A nearly three-year long lawsuit has attempted to recoup funds from Epstein’s estate, while separate cases against others such as Epstein’s alleged confidant Ghislaine Maxwell have come and gone.

Along with 10 entities belonging to the estate, two co-defendants who were once labelled “indispensable captains” in complaints about Epstein’s enterprise will pay the $105 million to U.S. Virgin Islands government. Much of the settlement will be recouped by having the estate repay the more than $80 million it received in tax benefits from the territory.

The attorney general argued that the territory was deceived regarding the tax benefits, while the lawsuit became complicated due to the estate’s cash flow shortage.

According to the New York Times, Epstein’s estate has just $22 million in cash despite the empire once amassing $600 million. The bulk of the funds have reportedly been going toward paying victims, legal representation, as well as the Internal Revenue Service. The estate will be granted one year to complete the payout, as other capital and assets are said to be tied to investments and are unavailable.

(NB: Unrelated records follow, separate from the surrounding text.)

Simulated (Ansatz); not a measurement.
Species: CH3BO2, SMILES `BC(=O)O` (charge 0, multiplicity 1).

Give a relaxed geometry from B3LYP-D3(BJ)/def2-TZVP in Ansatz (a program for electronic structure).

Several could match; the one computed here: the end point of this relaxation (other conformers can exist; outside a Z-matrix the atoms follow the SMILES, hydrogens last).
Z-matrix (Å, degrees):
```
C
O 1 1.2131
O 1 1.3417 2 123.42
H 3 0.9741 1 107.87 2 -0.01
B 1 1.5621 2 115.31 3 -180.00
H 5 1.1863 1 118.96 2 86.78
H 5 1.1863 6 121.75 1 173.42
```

“This settlement restores the faith of the People of the Virgin Islands that its laws will be enforced, without fear or favor, against those who break them. We are sending a clear message that the Virgin Islands will not serve as a haven for human trafficking,” said the attorney general.

The U.S. Virgin Islands Department of Justice also had gripes with the estate, resulting in an agreement to pay $450,000 to the government for environmental damage. The government found that Epstein “razed the remains of centuries’-old historical structures of enslaved workers to make room for his development,” said the department that sued the estate using an act called the Criminally Influenced and Corrupt Organizations Act, which is similar to mainland U.S. legislation against racketeering, often referred to as RICO.

The territory’s press release also states that the settlement with the Epstein estate is possibly the largest in its history: “Attorney General George acknowledged the dedicated work of her extraordinary team of attorneys for their relentless dedication and outstanding work in what is believed to be the largest monetary settlement in the history of the Virgin Islands.”